The Federal Communications Commission today issued some guidance on protection of consumer privacy. Short of any specific privacy rules, the FCC will apply provisions of Section 222 of the Communications Act to providers of broadband access services. In other words, substitute the term “telecommunications carrier” with the phrase, “broadband internet access service provider” and we will have a template for broadband access providers to follow when determining how to use consumer information that they collect either from consumers themselves or the other broadband access providers with which traffic, data, and private information are exchanged.
Which has me asking. Just what type of consumer information do broadband providers collect and how do they use it? To provide an example of information collected and how it is used, I took a look at the privacy agreement provided by All Points Broadband, a broadband provider located in Loudon County, Virginia. The company collects personal information including a subscriber’s name, billing address, credit card information, service address, and the nature of the devices used by the subscriber.
Personal information provided by the subscriber to the company may be combined with other personal data gleaned from the company’s Facebook page, the company’s affiliates, third party operators, market research firms, or credit reporting firms. All Points also collects non-personal information such as the specific device identifier for a subscriber’s device, the browser being used by the subscriber, or the page requested during a subscriber search.
The company also collects information about the use of their network including the equipment used on the subscriber’s premises, time when the service is being used, the type of data being transmitted, the content received and transmitted by the subscriber, and the websites visited by the subscriber.

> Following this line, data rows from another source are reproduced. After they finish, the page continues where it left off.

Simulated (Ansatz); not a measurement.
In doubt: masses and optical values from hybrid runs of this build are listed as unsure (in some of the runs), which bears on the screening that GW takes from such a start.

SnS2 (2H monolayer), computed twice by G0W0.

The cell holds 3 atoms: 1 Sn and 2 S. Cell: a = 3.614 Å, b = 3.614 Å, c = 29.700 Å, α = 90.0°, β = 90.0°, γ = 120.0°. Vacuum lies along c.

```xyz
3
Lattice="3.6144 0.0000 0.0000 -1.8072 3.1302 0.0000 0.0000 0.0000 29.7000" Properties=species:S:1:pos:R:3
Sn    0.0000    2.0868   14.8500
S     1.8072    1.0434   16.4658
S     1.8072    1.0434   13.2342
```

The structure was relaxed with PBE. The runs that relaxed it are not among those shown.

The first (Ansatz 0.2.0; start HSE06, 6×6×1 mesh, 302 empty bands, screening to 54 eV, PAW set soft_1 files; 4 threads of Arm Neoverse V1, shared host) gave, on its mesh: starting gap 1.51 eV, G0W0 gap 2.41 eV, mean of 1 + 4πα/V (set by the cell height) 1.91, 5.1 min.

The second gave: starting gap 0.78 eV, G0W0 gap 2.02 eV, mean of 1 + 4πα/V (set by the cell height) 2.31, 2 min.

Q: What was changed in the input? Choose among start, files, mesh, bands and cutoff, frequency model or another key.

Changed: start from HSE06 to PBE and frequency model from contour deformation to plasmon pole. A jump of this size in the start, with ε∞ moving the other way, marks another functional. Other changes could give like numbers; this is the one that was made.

And just how is this data being used? Network information is used by the company to monitor the performance of the company’s network. The company, using network information, assesses how the subscriber uses the company’s services including the amount and type of data beineg received and transmitted.
Personal information may be used to send the subscriber marketing and advertising messages about the company’s servivces and website. While disclosure of personal information to third parties is provided only with a subscriber’s consent, the company reserves the right to disclose non-personal information or any other information that the subscriber decides to make public.
In an era of big data, broadband companies are sitting on a treasure chest of information that can generate up to 10% economic value, depending on the quality of analytics, both from internal and external monetization points of view.
Could the FCC’s application of Section 222 to data collected by broadband providers threaten a provider’s revenues and profits? My answer is yes. For example, take Section 222(c)(1) of the Communications Act. Under this section, broadband access providers receiving customer proprietary network information would only be able to use this network information in the provision of broadband services from which the information was derived or for service necessary for providing broadband servivces.
Broadband providers would have to make the argument that network information has a distinct meaning from personal or run the risk of losing revenues from the acquisition and distribution of this data. Should the FCC’s network neutrality rules survive court challenge, the agency should consider making a distinction in its rules between network information and personal information.